Big Hope presents László Hudák’s photographs
László Hudák was one of the most motivated participants of the project called Inside Out – Photographs of Budapest’s Homeless, initiated by Scottish artist Dominic Hislop, then conceptualised and organised in collaboration with Hungarian artist Miklós Erhardt, in Budapest.
First in the series of further collaboration based projects the two artists signed as Big Hope, Inside Out began in July 1997. Between then and February 1998, around 40 homeless people living in Budapest were given simple colour disposable cameras and invited to take photographs of their everyday experience, in the knowledge that their pictures would later be viewed publicly as part of an exhibition and web site. The participants were approached on a fairly random basis in the city's metro stations and homeless shelters. When the prints were ready we recorded an interview with each photographer about their pictures.

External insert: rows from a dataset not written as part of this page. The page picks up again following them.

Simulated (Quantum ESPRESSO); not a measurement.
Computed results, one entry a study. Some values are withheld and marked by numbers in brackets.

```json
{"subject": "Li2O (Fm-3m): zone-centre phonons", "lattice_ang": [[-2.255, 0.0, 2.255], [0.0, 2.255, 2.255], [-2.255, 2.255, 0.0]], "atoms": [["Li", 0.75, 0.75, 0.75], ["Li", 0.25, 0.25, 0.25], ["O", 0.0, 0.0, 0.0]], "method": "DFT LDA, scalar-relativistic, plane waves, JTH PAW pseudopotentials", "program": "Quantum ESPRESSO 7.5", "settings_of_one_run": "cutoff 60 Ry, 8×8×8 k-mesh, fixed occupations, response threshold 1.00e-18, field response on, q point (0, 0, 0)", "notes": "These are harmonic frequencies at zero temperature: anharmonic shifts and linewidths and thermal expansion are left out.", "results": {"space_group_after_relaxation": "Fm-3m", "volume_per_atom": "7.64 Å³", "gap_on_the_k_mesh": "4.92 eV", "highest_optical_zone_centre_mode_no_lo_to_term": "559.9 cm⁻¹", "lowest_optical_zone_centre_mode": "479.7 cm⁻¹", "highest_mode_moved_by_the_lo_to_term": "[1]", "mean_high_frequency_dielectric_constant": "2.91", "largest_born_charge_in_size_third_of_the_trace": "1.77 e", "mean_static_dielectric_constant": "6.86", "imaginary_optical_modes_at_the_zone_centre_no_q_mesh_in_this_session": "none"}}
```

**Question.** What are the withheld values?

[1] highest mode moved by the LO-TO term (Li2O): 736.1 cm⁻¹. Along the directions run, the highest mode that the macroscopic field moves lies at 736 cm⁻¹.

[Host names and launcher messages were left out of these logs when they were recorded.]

The work was presented in two concurrent exhibitions, one in the the established art context of the Budapest Galéria, the other in the main hall of the largest homeless shelter in Budapest, as well as in many side events, talks, discussions and media appearances. In the following years, mostly due to the related website at www.bighope.hu, a narrower selection of images were invited to a number of international exhibitions*.
With the only brief being to record 'whatever is interesting or important to you in your everyday life' (in the knowledge that it will be publicly exhibited), the participants made their own choices about how to appoach the project and what to include in their pictures. Further, in presenting those pictures alongside a corresponding piece of text taken from the recorded interview about their work (rather than their lives) when the photographs had been processed, participants were free to determine the context (who are the people, where is the place, why is it important) for each picture and so complete the circle of representation. In this way ambiguous or emotional interpretations on the part of the viewer could be avoided and ultimately a connection that located the homeless experience within the broader condition of poverty being experienced by much of Budapest's inhabitants as a result of the political and economic changes could be made.
The lively and colourful results of the project contrasted with photodocumentary's gritty black and white tradition of 'no comment' aestheticizations of poverty. Such emotive images deprive the 'fallen' subject of any context to their life and identity beyond stereotypical notions of the shameful condition of homelessness and evoke a sense of helpless sympathy in the viewer. The Inside Out project challenges the viewers' liberal instincts to feel this self satisfied sympathy. Instead of being a collection of stereotypical homeless images of old men sad and begging they often capture people using the camera as most 'ordinary' people do, proudly showing off, having fun with their friends and children, and documenting unusual or amusing sights. There were many different approaches. Some people chose to take it upon themselves to document homelessness as a journalist might, going round, sneaking up to people sleeping on benches and taking their photo. Others doing something similar were more aware of the ethics of taking a stranger's photograph and mentioned in their comments that they asked permission, gave some money or a sandwich before taking their picture. Some took the opportunity to take pictures of their children, friends, girlfriends, boyfriends, fooling around. Some used the camera more seriously, taking pictures only of objects that had some poetic, metaphorical meaning for them.
László Hudák is a prominent example of this kind of poetic-documentary
attitude even though in his series of photos we can find illustrations
for all the variety of the above mentioned approaches: reality snapshots
are mixed with intimate quasi-traditional sociographic photographs, in
cases going as far as ‘staging’ the characters to communicate the message
more effectively. The comments he gave to his photos could stand alone
with their heroic narrative on homeless life. This narrative and his genuine
fight with his material to go as close to reality as possible, makes his
work one of the most symbolic individual contributions to the Inside Out
* In 1999, it was part of the ‘Kunst der neunziger Jahre in Ungarn’
(Hungarian Art from the Nineties) exhibition at the Akademie der Künstler
in Berlin and was shown in Aarhus, Denmark at IMAGE photographic gallery.
It was part of the 'After the Wall: Art and Culture in post-Communist Europe'
exhibition which opened at the Moderna Museet in Stockholm in 1999 and
later toured to Budapest and Berlin in 2000. It was included in 'Cooperativ',
in Ulm, Germany at Stadthaus Ulm in July 2000.